If you are a low-income earner and wish to apply for a mortgage, the best options for you to try are loan programs that are issued through or backed by a government program. Some such programs include:
If you are living or planning to live in a rural area in the USA, you may qualify for a USDA loan. USDA rural department provides these fixed-rate mortgage loans directly to the borrowers at low interest. You can also get this loan from a USDA-approved lender. You can get this loan at no down payment if you qualify.
You can qualify for a USDA loan, if:
- You are buying a home as a primary residence
- You can prove that you are able to manage your debt
- Your DTI ratio is 41 percent or lower
The amount that you can get depends on the kind of income you earn. This income limit can vary by location and program.
Although not directly provided, an FHA loan is insured by the Federal Housing Administration. You can get an FHA loan from an FHA-approved lender at a down payment as low as 3.5 percent of the purchase price of your home.
You can qualify for an FHA loan if:
- Your credit score is 500 or higher
- You are taking a loan to purchase your primary residence
- Your LTV (loan-to-value) ratio is at least 90 percent
- The home you are purchasing meets the minimum eligibility standards and has been appraised by an FHA-approved appraiser
- You can afford to pay a down payment of at least 3.5 percent of the home price
The maximum limit of FHA loans you can get depends on the type of property you are buying and the cost of living of the locality. Nevertheless, an FHA loan requires you to pay Mortgage Insurance Premium, both as an upfront amount and an annual premium.
Another type of loan you can apply for if you are from the low-income category is an HFA loan. Provided by the state’s HFA (Housing Finance Agency), the guidelines for this program varies from state to state. HFAs buy these loans once the local lenders provide them to the borrowers.
The general qualification requirements of an HFA loan are:
- You have to be buying a home for the first time
- Your personal income should not exceed the specified limit
- You have to meet the minimum credit score requirement
Apart from low or zero down payment and low-interest rates, most HFA programs also offer closing-cost assistance and also mortgage tax credit certificates. Through these certificates, you can claim tax credits worth 20 to 40 percent of the mortgage interest that you pay every year. You can also get down payment assistance.
Fannie Mae and Freddie Mac Loan Products
The mortgage giants Freddie Mac and Fannie Mae also provide certain mortgage products known as HomeReady and Home Possible for low-income homebuyers. You can get one of these for a 3 percent down payment if your income is lower than 80 percent of the median income specified for your area.

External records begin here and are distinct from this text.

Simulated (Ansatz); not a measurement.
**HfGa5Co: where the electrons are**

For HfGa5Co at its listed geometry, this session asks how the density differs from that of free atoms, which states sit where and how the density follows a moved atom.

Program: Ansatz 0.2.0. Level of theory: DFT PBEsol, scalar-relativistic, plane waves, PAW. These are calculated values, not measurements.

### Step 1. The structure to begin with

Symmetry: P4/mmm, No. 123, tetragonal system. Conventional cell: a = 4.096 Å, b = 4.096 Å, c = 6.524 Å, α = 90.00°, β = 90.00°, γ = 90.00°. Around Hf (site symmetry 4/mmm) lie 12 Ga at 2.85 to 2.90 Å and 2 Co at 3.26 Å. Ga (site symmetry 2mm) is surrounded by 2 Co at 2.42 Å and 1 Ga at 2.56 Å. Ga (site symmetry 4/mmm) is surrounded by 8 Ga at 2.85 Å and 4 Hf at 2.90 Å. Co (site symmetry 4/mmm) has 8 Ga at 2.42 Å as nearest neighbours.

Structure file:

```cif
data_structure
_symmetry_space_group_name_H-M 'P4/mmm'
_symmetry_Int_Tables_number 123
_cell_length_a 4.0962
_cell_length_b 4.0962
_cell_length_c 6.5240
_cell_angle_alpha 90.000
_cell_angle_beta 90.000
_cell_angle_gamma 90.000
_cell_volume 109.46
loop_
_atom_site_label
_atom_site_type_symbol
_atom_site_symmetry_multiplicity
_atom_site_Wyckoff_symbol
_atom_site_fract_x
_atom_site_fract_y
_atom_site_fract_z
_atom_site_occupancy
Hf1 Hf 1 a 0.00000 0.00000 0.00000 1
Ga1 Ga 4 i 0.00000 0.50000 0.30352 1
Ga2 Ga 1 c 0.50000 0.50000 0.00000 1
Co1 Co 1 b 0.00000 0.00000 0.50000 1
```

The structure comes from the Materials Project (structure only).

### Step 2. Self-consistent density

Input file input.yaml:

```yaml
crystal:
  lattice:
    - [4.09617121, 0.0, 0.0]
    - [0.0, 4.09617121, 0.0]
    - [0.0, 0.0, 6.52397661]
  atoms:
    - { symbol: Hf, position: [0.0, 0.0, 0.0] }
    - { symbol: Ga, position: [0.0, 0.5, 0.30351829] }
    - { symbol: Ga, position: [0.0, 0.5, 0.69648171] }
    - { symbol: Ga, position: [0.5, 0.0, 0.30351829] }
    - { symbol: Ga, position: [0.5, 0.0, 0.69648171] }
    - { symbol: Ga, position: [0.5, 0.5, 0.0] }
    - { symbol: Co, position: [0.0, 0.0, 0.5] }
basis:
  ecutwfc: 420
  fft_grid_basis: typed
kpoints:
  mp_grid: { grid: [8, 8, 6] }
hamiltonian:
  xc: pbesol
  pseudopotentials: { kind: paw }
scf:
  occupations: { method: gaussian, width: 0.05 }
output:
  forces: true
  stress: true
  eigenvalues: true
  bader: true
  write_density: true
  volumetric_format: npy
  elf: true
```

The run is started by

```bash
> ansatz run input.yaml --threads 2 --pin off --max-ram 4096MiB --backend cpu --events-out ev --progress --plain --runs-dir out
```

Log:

If you are a veteran or a military service member, or even a spouse of one of these, you can get a VA loan for no down payment. Get in touch with a few VA loan lenders through VA leads, and find out if you qualify for one.
Apart from the above, you can also check out HUD homes if you have not yet started your house hunting process. The Department of Housing and Urban Development buys foreclosed homes that are bought with FHA loans and auctions at prices below market value. However, these homes might need some serious repairs or updates. Also, it could take a while for these transactions to go through.
The Bottom Line
Buying your dream home is possible even if you are earning a low income. However, you can make yourself an attractive borrower by working on your credit score, saving for your down payment, using a co-signer, and paying off your debts.